“For what it’s worth,” F. Scott Fitzgerald wrote, “it’s never too late . . . to be whoever you want to be. There’s no time limit, stop whenever you want. You can change or stay the same, there are no rules to this thing. We can make the best or the worst of it. I hope you make the best of it. . . . I hope you live a life you’re proud of. If you find that you’re not, I hope you have the strength to start all over again” (“The Curious Case of Benjamin Button”).
It’s a perfect quote for the beginning of Lent, the annual season in which we reorient ourselves to the One in whom “we live and move and have our being” – when we try to muster the will and the strength to start all over again. I expected to be better than I am at starting all over again, I’ve had so many opportunities to do it and so much practice. But when I look back on even my best efforts, I realize how clumsy and ineffective they were. I know I’m not alone.
Some years ago, a fellow from the Adirondacks called up Willem Lange, one of Vermont’s treasured storytellers, wanting to know if he had the time to restore an old canoe. Lange didn’t have the time, but since it was the kind of thing he could do in the evenings, and since he loved old canoes, he told the man to bring it over. The canoe was a rare, vintage beauty. “If its owner had brought me a Stradivarius,” Lange wrote, “I’d have felt no more reverent about it” (Willem Lange, “The Old Canoe,” Tales from the Edge of the Woods, Hanover, N.H.: University Press of New England, 1998).
Long before the canoe had been refurbished by someone Lange described as “an impatient young varnisher just learning his trade.” Shortcuts and inexperience had left their telltale marks: runs in the varnish and a few quick, cheap substitutes for original parts. It didn’t take him long, however, to recognize the canoe was one he himself had clumsily revarnished a half-century earlier. He even recalled the part he played in the canoe’s history, when he served as a guide for the family who owned it then, a history that included a trap laid for a peeping Tom. The canoe still bore signs of that history in the birdshot trapped in its then-fresh varnish.

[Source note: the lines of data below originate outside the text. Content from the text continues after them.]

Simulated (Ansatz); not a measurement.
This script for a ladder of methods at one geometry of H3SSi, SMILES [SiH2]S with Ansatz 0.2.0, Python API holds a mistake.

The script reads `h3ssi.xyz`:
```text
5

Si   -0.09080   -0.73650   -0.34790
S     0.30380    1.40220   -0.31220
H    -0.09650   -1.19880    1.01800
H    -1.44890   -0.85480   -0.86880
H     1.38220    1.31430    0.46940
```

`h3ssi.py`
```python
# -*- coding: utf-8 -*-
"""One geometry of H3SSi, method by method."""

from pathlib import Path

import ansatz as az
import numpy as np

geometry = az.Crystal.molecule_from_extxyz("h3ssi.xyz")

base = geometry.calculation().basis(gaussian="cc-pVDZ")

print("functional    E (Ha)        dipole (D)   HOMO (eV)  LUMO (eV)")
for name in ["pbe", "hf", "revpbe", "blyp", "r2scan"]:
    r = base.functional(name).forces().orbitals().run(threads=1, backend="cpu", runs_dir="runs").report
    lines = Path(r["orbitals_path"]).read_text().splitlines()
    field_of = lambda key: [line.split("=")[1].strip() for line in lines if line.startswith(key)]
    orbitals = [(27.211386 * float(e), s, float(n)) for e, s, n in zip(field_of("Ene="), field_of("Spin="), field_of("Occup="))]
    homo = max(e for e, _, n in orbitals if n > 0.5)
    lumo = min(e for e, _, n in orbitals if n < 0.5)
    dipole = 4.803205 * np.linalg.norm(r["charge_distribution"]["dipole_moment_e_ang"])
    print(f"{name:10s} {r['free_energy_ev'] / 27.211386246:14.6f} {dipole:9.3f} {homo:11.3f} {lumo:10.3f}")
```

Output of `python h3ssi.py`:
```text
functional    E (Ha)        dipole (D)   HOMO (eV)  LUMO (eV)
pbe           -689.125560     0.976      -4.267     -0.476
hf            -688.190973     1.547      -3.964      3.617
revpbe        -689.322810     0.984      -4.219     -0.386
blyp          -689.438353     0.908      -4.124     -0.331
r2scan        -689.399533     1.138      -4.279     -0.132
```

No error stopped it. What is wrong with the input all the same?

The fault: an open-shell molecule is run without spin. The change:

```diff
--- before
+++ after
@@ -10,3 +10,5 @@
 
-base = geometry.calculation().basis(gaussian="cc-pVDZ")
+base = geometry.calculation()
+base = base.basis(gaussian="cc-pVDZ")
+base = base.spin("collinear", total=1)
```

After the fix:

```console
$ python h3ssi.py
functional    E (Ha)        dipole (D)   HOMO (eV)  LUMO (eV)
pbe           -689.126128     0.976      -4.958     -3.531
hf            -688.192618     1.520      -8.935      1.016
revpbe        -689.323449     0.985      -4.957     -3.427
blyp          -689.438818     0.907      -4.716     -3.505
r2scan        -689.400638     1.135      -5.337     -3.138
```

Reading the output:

Lange’s recognition of his inexperienced earlier work reminded me of a time twenty or so years ago when I looked over some sermons I had written early in my career, the product of an earnest but clumsy and inexperienced young pastor, sermons that I had saved for the day when they might again be useful. Lange could correct his work on the old canoe with some judicious stripping and sanding and the skilled application of new varnish. There was no such remedy for my old sermons; I could only consign them to the recycling bin and start fresh, which I did with no regrets. A weight was lifted.
A couple of years ago I purged my files again. It was easier that time, requiring only a few keystrokes instead of hauling boxes of paper to the shredder. It was also easier because I recalled how it feels to let go of such a load and start fresh – to free myself of how I once saw things so I could see more clearly the brand-new life around me and not have to discover in a few years how stale even the best of my work will have become.
Thirteen years before his death and a few months before he won the Nobel Prize for Literature, William Faulkner wrote, “It is my ambition to be, as a private individual, abolished and voided from history, leaving it markless, no refuse save the printed books; I wish I had enough sense to see ahead thirty years ago, and like some of the Elizabethans, not signed them” (Selected Letters of William Faulkner, ed. Joseph Blotner, New York: Random House, 1977).
Recalling those 2,000 or so purged sermons and looking ahead to whatever I may write next, I’ll probably sign what I publish, Faulkner’s intention notwithstanding and my ego being what it is. But I expect in time I’ll regret these new sermons as well, like I might regret other choices I made to start all over again in life. But here’s the thing about growing: there are always things to leave behind – the debris of wrong turns and poor judgment, the skins of old selves we’ve outgrown and cast off, as our new selves – which is to say our original, authentic selves – are clarified and revealed.
Any time’s a good time to do that; Lent just happens to be particularly appropriate for it. The process need not be gloomy, stringent, and burdensome. We can simply start where we are, making sure our life choices reflect, or begin to reflect, our hopes and not our fears. We can simply ask: Is this the way life was meant to taste, the way I want my life to taste? Can I make choices that are more lifegiving, more tasty, like the choice Mrs. Peterkin finally came to confront?
As E.B. White told the story from The Peterkin Papers, “Mrs. Peterkin poured herself a delicious cup of coffee and then, just as she was ready to drink it, realized that she had put salt in it instead of sugar. Here was a major crisis. A family conference was held, and the chemist was called in on the case. The chemist put in a little chlorate of potassium, but the coffee tasted no better. Then he added some tartaric acid and some hypersulfate of lime. It was no better. The chemist then tried ammonia and, in turn, some oxalic, cyanic, acetic, phosphoric, chloric, hyperchloric, sulfuric, boracic, silicic, nitric, formic, nitrous nitric, and carbonic acid. Mrs. Peterkin tasted each, but it still wasn’t coffee. After another unsuccessful round of experimentation, this time with herbs, Elizabeth Eliza took the problem to the lady from Philadelphia, who said, ‘why doesn’t your mother make a fresh cup of coffee?'” (E.B. White, “Coon Tree,” Essays of E.B. White, New York: Harper & Row, 1977).
Life can be – and often is – a wilderness of difficult life choices that cannot be avoided or deferred, like those the gospels tell us Jesus had to make in his wilderness (Matt. 4:1-11). But maybe the place for us to start is not by adding things to our lives to cure the bitter taste – disciplines and obligations and such. Maybe the place to start is by asking if there’s another cup of coffee in the pot, another way to live that is simpler, more authentic, less processed, more direct and unmediated. Maybe the place to start is simply to ask if there’s another cup of coffee in the pot and to live with the question for the rest of the season.